Thoughts on Food
I find it strange, Saunders' emphasis on the restaurant as the 'artwork' rather than the food.
What is different about food that it needs to be treated differently to other arts?
It is time-based, for one thing - so is music and film, but unlike these you can't eat precisely the same dish twice. In this way perhaps it is more like live performance - repeated but never exactly the same.
It is similar to - or at least starts off like - visual art, the bizarre deviation being that the art is destroyed (transformed, if you prefer) in order to engage with it.
It's something of a multi-layered experience as the visual becomes taste, becomes part of your body, is digested and extruded. Food then needs to engage with digestion as part of the medium; perhaps the difficulty there is that no two bodies are identical - but then neither are the minds that 'digest' other artforms.
Food is a work that continues after you have left the venue.
Saunders mentions the trap of liking food to sex - it is a live 'performance' that engages with you physically - but unlike sex, food engages impersonally. At a stretch you are engaging with the chef, but food isn't about people. The closest related medium I can think of is instrumental music.
Saunders makes a similar connection, though for the reason that music and food are both abstract aesthetic experiences that cannot easily be analysed - their 'form and meaning are one'. I don't wholly agree, as it's not true that music is entirely without literary themes, without metaphor and imagery. There are perhaps corresponding elements to food, however rarely if ever does food attempt to express an actual story.

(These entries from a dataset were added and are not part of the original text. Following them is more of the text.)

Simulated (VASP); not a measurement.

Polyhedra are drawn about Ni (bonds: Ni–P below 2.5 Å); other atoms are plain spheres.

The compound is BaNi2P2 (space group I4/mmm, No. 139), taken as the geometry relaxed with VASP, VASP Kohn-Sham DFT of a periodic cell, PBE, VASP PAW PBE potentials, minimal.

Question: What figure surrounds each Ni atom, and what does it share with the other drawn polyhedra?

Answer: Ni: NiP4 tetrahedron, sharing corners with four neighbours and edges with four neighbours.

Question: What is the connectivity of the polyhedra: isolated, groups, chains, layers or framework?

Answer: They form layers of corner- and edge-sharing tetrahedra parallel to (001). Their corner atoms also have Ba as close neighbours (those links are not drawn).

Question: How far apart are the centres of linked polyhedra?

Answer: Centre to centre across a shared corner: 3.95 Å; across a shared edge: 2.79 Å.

Does the cook imbue their work with meaning? Or rather do they play with aesthetic? I find the latter more likely, and certainly it is what most customers expect from the experience.
It is odd then, that food is a bit of an improvisation on the part of the customer - most dishes are not required to be eaten in a certain way (mouthful to mouthful), so even if it were possible for two customers to eat the exact same meal, they would not eat it in the same way. Because of this there will often be too much sauce in one mouthful, too much salt in another. I suppose in a way this is true for all art - people respond differently to the same things, taking in different aspects of a work in a different order to other people experiencing the same work (such as focusing on the lighting at one point in a theatrical performance rather than the music) - yet with food you can physically witness the art being processed, which makes it able to be controlled to some extent.
It's also usually up to the customer to choose the course of their meal, progressing from dish to dish, which could conceivably be disastrous for the overall experience (the difference similar to that between an album arranged by intention and a musical library set to random) - unless the menu is somehow composed such that all variations will blend well.
The biggest difference between food and other art forms is that food is very much functional, expected to satisfy a physical need - so who has the time or money to risk experimental, perhaps indigestible, meals that may have more 'literary' merit, more of a story, more meaning to them?
Perhaps food is more comparable to design artefacts, especially considered on a sliding scale - 'undigestible' books may be considered to have great merit, uncomfortable but fashionable shoes may still be worn, but if food is not especially edible, no-one cares what its 'meaning' is.